Nigeria: Holes in Tinubu's Democracy Day Speech

18 June 2024
opinion

The only item of public interest in President Bola Tinubu's Democracy Day 2024 speech was the steady move towards enacting a new national minimum wage law. The rest was mere run-of-the-mill.

It contained very little of the challenges that our democracy faces and efforts to tackle them. The most outstanding of these is the controversy the last general elections provoked. It dashed what remained of the hope of the average Nigerians in their ability to choose their leaders and get justice in the Judiciary.

A new INEC Chairman is due for appointment next year. We will still be stuck in the dilemma whereby a player in a football match will still have the power to appoint the referee. So long as a president continues to appoint the INEC Chairman, National Commissioners and State Resident Electoral Commissioners, RECs, we can never have free and fair elections. Ruling party stalwarts will continue to be appointed into the INEC.
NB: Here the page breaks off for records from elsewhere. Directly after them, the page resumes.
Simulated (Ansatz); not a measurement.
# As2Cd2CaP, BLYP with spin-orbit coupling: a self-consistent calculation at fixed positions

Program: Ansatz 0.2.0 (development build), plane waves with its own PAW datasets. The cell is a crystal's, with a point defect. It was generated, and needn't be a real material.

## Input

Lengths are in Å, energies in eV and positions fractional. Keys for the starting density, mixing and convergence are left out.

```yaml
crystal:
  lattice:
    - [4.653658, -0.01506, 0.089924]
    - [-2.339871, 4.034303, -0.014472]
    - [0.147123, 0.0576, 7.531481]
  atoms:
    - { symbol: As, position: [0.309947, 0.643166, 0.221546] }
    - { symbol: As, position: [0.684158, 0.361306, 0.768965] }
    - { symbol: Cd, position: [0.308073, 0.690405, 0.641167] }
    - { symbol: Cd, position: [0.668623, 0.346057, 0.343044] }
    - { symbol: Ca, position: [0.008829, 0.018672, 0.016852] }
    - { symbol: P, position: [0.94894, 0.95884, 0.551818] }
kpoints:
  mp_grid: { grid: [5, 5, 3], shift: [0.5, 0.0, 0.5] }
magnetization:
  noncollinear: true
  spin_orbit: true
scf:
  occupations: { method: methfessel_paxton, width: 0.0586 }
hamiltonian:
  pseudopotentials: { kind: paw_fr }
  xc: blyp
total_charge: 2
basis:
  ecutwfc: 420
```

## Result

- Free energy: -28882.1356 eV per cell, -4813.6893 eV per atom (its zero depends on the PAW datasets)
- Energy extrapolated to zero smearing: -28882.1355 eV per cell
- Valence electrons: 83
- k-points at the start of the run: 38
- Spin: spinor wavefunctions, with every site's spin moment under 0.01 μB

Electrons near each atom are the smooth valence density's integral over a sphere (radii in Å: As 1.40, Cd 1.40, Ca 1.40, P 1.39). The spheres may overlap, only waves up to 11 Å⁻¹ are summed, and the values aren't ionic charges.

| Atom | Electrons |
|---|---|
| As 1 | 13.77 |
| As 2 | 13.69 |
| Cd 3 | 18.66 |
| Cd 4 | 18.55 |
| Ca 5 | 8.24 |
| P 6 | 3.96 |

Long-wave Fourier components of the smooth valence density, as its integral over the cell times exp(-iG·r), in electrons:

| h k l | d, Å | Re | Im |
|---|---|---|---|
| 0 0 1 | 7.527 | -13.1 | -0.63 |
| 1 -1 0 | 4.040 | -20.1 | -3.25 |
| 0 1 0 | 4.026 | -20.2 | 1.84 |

We urgently need comprehensive reforms of INEC, the Judiciary and our electoral laws. In his speech, President Tinubu correctly identified himself as one of the soldiers for democracy some 25 years ago. The question is: has he continued in that light since he became a full-fledged politician? Has he lived up to the ideals which he demanded as an activist?

Never in the 25 years of our renascent democracy have we witnessed the quantum of impunities such as abductions and brutalisation of journalists and other citizens as in Tinubu's first year in office. Journalists are now abducted and detained for alleged offences that could easily have been treated under extant laws.

This was the kind of power show that the infamous Frank Omenka of the Directorate of Military Intelligence, DMI, visited on journalists and citizens under General Sani Abacha. It is highly disappointing that we should go through such ugly experiences under the watch of a respected pro-democracy activist. The military and police have become too visible in the dehumanisation of the citizenry for comfort. This must stop.

Also, democracy is nothing if it has no dividends for the people. Apart from greater civil liberties, life should be more abundant. Yet, we have never had it so bad as in the past year.

President Tinubu must walk his talk.